Inflation - US Consumers Are Starting To Notice…

Federal Reserve officials have downplayed inflation fears, arguing elevated readings will merely be "transitory" since inflation expectations are "well anchored". However the University of Michigan sentiment index suggests households are noticing higher prices and they don't like what they see...

The final release of a busy morning for US data is perhaps the most interesting. The Federal Reserve has been brushing aside recent elevated inflation readings, arguing that they are “transitory” with officials confident in this position because inflation expectations are “well anchored”.

Well, today’s University of Michigan sentiment report suggests they perhaps aren't so well anchored with 5-10Y ahead expectations jumping from 2.7% to 3.1% with 1Y ahead expectations pushing up to 4.6% from 3.4%.

Consumer inflation expectations - University of Michigan

(Click on image to enlarge)

source: Macrobond, ING

This mirrors moves in market inflation expectations with the break-even inflation rates derived from 10Y Treasury Inflation Protected Securities (TIPS) having risen from 2% at the start of the year to 2.52% now. For the 2Y they have gone from 2% to 2.8%.

Clearly consumers are noticing what is going on and this was a key reason behind a fall in overall consumer sentiment to 82.8 from 88.3 (consensus 90.0) despite strong growth, decent job opportunities and rising asset prices.

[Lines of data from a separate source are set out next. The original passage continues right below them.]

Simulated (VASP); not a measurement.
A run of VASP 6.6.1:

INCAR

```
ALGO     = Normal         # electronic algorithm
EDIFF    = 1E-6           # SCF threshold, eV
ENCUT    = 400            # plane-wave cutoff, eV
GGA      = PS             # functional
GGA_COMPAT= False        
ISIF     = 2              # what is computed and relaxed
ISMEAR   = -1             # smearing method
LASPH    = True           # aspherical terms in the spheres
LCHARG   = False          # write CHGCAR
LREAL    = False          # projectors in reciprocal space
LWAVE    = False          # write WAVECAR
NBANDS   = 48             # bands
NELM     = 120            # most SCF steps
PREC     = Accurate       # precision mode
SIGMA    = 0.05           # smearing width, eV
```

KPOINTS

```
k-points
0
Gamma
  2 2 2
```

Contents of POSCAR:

It is possible that the recent outage of the Colonial pipeline and fears of gasoline shortages and higher prices have played a part. Consequently, we acknowledge the potential for a partial reversal next month, but we doubt that it will be a full retracement. There are no additional Federal Reserve officials scheduled to speak this week, but we would imagine the scheduled Fed speakers next week would have to at least acknowledge the emergence of sharply higher consumer price expectations.

Disclaimer: This publication has been prepared by the Economic and Financial Analysis Division of ING Bank N.V. (“ING”) solely for information purposes without regard to any ...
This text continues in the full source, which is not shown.